To wholeheartedly and ungrudgingly approve of, or take genuine pleasure in, another person's good fortune.
To wholeheartedly and ungrudgingly approve of, or take genuine pleasure in, another person's good fortune — to not begrudge but celebrate their success.
The Yiddish verb from which Modern Hebrew firgun derives, and the cognate of German gönnen/vergönnen — but warmer and more communal in its Ashkenazi connotation. Unlike Buddhist mudita (a meditative virtue), fargin is an everyday relational act of not-begrudging; unlike naches (reflected pride in a loved one's achievement), it is the act of ungrudgingly granting another, often a peer, their good. The exact positive antonym of Gluckschmerz.
From Yiddish farginen “to not begrudge, to grant willingly.”

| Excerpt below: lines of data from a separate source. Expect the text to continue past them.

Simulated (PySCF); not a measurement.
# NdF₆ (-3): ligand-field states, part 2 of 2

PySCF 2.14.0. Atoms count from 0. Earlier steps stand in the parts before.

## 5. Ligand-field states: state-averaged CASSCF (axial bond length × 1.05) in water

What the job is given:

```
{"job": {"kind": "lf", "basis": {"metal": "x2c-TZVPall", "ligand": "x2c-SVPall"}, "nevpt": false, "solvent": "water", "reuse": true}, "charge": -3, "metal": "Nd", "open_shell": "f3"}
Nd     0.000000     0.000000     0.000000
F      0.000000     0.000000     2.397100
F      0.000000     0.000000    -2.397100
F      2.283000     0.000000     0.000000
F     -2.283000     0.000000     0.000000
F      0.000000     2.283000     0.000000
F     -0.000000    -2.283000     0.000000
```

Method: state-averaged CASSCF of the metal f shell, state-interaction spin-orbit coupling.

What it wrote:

Yiddish פֿאַרגינען (farginen), cognate of German vergönnen “to grant, not begrudge,” from the Germanic verb underlying gönnen.
Documented as a Yiddishism in American English (Steinmetz, 1986); Hebrew firgun is a modern (1970s) borrowing of this very verb.
The respelling “faygin” is informal/non-standard; the attested forms are fargin / farginen. The hard-g pronunciation is correct (unrelated to the soft-g literary name Fagin).